3
votes

I am trying to make the below elasticsearch query to work with spring data. The intent is to return unique results for the field "serviceName". Just like a SELECT DISTINCT serviceName FROM table would do comparing to a SQL database.

{
  "aggregations": {
    "serviceNames": {
      "terms": {
        "field": "serviceName"
      }
    }
  },
  "size":0
}

I configured the field as a keyword and it made the query work perfectly in the index_name/_search api as per the response snippet below:

"aggregations": {
        "serviceNames": {
            "doc_count_error_upper_bound": 0,
            "sum_other_doc_count": 0,
            "buckets": [
                {
                    "key": "service1",
                    "doc_count": 20
                },
                {
                    "key": "service2",
                    "doc_count": 8
                },
                {
                    "key": "service3",
                    "doc_count": 8
                }
            ]
        }
    }

My problem is the same query doesn't work in Spring data when I try to run with a StringQuery I get the error below. I am guessing it uses a different api to run queries.

Cannot execute jest action , response code : 400 , error : {"root_cause":[{"type":"parsing_exception","reason":"no [query] registered for [aggregations]","line":2,"col":19}],"type":"parsing_exception","reason":"no [query] registered for [aggregations]","line":2,"col":19} , message : null

I have tried using the SearchQuery type to achieve the same results, no duplicates and no object loading, but I had no luck. The below sinnipet shows how I tried doing it.

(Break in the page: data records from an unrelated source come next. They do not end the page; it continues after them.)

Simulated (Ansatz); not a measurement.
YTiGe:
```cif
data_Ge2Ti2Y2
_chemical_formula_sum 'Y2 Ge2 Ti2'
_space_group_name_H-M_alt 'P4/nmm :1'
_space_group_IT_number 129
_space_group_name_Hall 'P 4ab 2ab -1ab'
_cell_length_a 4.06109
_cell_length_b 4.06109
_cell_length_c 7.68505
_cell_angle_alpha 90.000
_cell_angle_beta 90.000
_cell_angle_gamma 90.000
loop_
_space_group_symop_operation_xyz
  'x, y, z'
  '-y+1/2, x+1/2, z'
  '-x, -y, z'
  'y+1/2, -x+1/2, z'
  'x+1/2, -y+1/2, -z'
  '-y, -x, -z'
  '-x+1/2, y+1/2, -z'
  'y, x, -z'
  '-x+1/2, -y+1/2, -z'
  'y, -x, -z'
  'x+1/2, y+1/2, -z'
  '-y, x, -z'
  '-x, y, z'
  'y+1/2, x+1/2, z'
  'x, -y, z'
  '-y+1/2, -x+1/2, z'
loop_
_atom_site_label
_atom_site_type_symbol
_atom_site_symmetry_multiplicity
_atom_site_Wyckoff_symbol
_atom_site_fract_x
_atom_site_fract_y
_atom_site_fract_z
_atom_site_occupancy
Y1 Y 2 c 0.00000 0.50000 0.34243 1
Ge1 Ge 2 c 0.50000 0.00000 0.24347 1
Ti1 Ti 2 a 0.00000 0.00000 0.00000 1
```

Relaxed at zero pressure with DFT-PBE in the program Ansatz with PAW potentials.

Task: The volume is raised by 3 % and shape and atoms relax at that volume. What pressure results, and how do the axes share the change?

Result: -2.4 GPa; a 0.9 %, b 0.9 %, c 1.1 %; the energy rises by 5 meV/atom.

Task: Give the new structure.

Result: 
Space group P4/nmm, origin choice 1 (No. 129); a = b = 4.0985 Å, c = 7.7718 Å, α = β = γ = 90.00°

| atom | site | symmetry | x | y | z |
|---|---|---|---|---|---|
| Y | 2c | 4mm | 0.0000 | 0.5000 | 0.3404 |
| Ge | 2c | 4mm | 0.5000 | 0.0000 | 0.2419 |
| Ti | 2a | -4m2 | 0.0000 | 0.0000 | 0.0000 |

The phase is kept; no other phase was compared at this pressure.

final TermsAggregationBuilder aggregation = AggregationBuilders
                .terms("serviceName")
                .field("serviceName")
                .size(1);
        SearchQuery searchQuery = new NativeSearchQueryBuilder()
                .withIndices("index_name")
                  .withQuery(matchAllQuery())
                  .addAggregation(aggregation)
                  .withSearchType(SearchType.DFS_QUERY_THEN_FETCH)
                  .withSourceFilter(new FetchSourceFilter(new String[] {"serviceName"}, new String[] {""}))
                  .withPageable(PageRequest.of(0, 10000))
                  .build();

Would someone know how to achieve no object loading and object property distinct aggregation on spring data?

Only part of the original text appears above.